Malaysian jihadist takes over ISIS Southeast Asia

After the death of ISIS –Southeast Asia leader Isnilon Hapilon, a new ISIS Southeast Asia leader emerges.

Abu Sayyaf group, Malaysia
Filipino soldiers stand near the bodies of members of Abu Sayyaf group, killed during a firefight with government soldiers, after they rescued two Indonesian hostages from Islamist militant captors, in Jolo, Sulu in southern Philippines, September 7, 2017 Reuters

Police authorities have identified the successor of former ISIS-inspired leader for Southeast Asia Isnilon Hapilon, who was killed in a heavy encounter between Philippine security forces and members of the local militant group in Marawi City.

According to police authorities, Malaysia extremist Amin Baco assumed the role of the new "emir" of the ISIS franchise in Southeast Asia.

Police Chief Ronald Bato confirmed the report after security forces arrested another terrorist Muhammad Ilham Syaputra, an Indonesia national, who confessed that Baco is now leading the ISIS-inspired militant group in Southeast Asia.

Syaptura, who is an IT graduate, was the ISIS local group's drone operator and was involved in monitoring the movements of the Philippine soldiers during the first days of the Marawi battle that started on May 23.

Baco was reported to leave Marawi City at the height of the battle but police intelligence officials said they are still trying to verify the information.

The ISIS franchise was earlier led by Isnilon Hapilon of the Abu Sayyaf Group, a militant group operating in Basilan Province and Omar Maute from Lanao Sur Province. Both leaders were killed when the Philippine military launched heavy bombing on their suspected strongholds in Marawi last October 16.

The new ISIS leader for Southeast Asia traces his militant experience with the Jemaah Islamiyah (JI), a regional terrorist network operating in the Southern Philippines. He was known to be a close-in associate of Malaysian terrorist Zulkifli bin Hir alias Marwan.

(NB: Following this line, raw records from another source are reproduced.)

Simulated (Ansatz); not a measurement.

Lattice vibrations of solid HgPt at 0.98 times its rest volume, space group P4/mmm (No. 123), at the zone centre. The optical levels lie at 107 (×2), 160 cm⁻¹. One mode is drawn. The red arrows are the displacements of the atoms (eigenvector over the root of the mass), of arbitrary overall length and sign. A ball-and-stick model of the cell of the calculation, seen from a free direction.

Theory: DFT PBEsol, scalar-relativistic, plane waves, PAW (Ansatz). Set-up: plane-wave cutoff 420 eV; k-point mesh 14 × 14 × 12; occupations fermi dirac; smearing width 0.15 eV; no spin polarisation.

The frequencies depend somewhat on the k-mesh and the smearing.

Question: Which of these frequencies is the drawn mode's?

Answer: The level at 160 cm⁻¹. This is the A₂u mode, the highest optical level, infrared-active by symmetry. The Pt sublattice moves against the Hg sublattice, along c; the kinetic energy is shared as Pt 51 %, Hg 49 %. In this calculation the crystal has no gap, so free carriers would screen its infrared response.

Marwan is Asia's most wanted terrorist for leading many bomb attacks in different parts of Southeast Asia with US$5 million reward money on his head offered by the US government.

He was killed during an encounter with the PNP special action forces that also cost the lives of 44 policemen on January 25, 2015.

While the Philippine government claimed the war in Marawi is over, there are still dozens of terrorist fighters, known as stragglers, fighting back Philippine soldiers in the country's sole Islamic City.